My daughter is obsessed with making slime. She has been for more than a year now. After making dozens (hundreds?) of batches, she’s become pretty good at it. She throws together a batch of slime the way a seasoned chef might prepare a meal, albeit with different ingredients: a bit of baking soda, a splash of saline solution, just a touch of Elmer’s glue. Voila! It’s slime perfection.
As I cleaned the kitchen last night, she decided to make some slime. She knows she has to clean up after herself, and she does a good job, so it’s no big deal. “I’m going to make this purple,” she said, as she added a few drops of blue coloring to the pure white concoction.
She kneaded and folded and swirled and pulled until she’d created something so smooth and shiny that she could have put it in a plastic container and sold it at the checkout lane for $7.99.
“I’m going to add some sand,” she said after she was done. “Now some fake snow.” She worked for another fifteen minutes, unsure how the sand and snow would affect the slime. After she worked it in, she asked me to watch as she held it out in front of her and pulled it apart.

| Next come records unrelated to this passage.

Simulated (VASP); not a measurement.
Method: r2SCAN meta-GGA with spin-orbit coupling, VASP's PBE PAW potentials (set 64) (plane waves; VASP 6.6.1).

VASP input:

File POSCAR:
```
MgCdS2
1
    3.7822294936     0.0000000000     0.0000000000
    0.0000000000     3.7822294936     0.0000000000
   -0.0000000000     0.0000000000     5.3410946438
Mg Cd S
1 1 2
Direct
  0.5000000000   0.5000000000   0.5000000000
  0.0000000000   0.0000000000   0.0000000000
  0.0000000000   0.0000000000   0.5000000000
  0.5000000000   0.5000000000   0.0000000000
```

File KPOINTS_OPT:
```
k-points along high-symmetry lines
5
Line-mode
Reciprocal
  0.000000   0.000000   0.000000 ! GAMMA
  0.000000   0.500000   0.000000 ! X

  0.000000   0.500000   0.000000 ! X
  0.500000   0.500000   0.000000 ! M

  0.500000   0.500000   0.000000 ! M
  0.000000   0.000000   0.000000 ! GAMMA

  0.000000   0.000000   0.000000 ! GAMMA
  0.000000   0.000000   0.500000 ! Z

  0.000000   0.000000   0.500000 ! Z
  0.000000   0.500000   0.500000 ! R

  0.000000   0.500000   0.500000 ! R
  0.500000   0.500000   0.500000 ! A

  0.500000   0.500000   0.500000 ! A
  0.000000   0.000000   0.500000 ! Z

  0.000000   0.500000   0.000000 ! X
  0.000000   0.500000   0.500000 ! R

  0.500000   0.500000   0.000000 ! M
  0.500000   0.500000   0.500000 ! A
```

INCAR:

As soon as she yanked the slime into two pieces, an avalanche of sand cascaded to the floor. She looked up at me, eyes wide, hands still in front of her, and said, “I’ll go get the broom.”
She put down the slime, got the broom, and started cleaning. But after a few seconds she put down the broom and said, “I don’t think I’m going to be able to broom it all up. I’ll use wipes instead.”
Broom it all up? Doesn’t she mean sweep?
Of course she does, but I kept my mouth shut. Hearing my smart, confident, eight-year-old daughter use the wrong word tugged at my heart.
I love watching kids learn how to talk. It’s such a long process of discovery and accomplishment, a step toward becoming a functioning, independent person in society. But is there anything sweeter than a kid who’s using a word that’s not quite right, or saying a word in his or her own unique way?
These lingual missteps remain some of my favorite memories from watching my kids grow. And the fact that my daughter is eight and still learning is just fantastic.
A couple of years ago I beamed with pride when she expressed disgust that someone had left a “smoker” on the ground. Yes, I was happy that we’d made it clear to her that smoking is a disgusting, unhealthy habit, but at that moment I was most happy that she had to invent her own word for cigarette!
All kids have their own unique way of speaking as they learn English. (I suspect these sorts of things happen in other languages, too, but other than a smattering of Espanol, I’m stuck speaking and understanding English only.)
Seventeen years ago my older daughter used the word hangaburder. At some point – perhaps without us even noticing when it happened – she switched to hamburger. (Someone might want to check with the Oval Office to ensure they’re aware that hamberders don’t exist.)
One of my sons pronounced the letter L like a Y for a long time, which meant he’d say things like, “I yike ice cream” or “I yove you.” We were in no hurry to correct him. He’s twelve now, and has developed his own interests, and somewhere along the line he figured out how to say the letter L. So you’ll never hear him say, “I hope the Brewers yose today.”
I have the good fortune to spend a lot of time around a two-year-old who’s learning to talk. Every time he says, “I can’t want to do that,” I breathe a sigh of relief. He’ll learn soon enough. For now, I’d rather bask in the innocence of a kid who doesn’t know the difference between can’t and don’t!
At some point these speaking mistakes will lose their loveliness. I cringed every time I heard a particular Chicago radio DJ say the word biopic so that it rhymed with myopic, rather than the correct pronunciation, bio-pic.
But I’m not sure of the cutoff. I still delight that there’s practically zero chance that my older daughter will say the word seashell as it should be pronounced, rather than sheshell.
I think if she’s still having trouble when she reaches thirty, I’ll give her a hand.
There’s just nothing like the expressive purity of a child learning to use this language we take for granted. They grow out of it simply by talking and listening. Only when I look back at old videos do I realize how much my kids’ speech changes year-to-year. R sounds become more R and less W. S sounds become more teeth and less tongue. Other changes I can’t even describe take root.
Then I become nostalgic for how they used to talk even though I hadn’t realized their speech had changed.
But if they’re anything like me, they’ll never get rid of a peculiarity or two. I have to pause and repeat every time I say the word roar. Whose idea was it to put two R’s so close together?
I wish someone would have broomed away one of those R’s.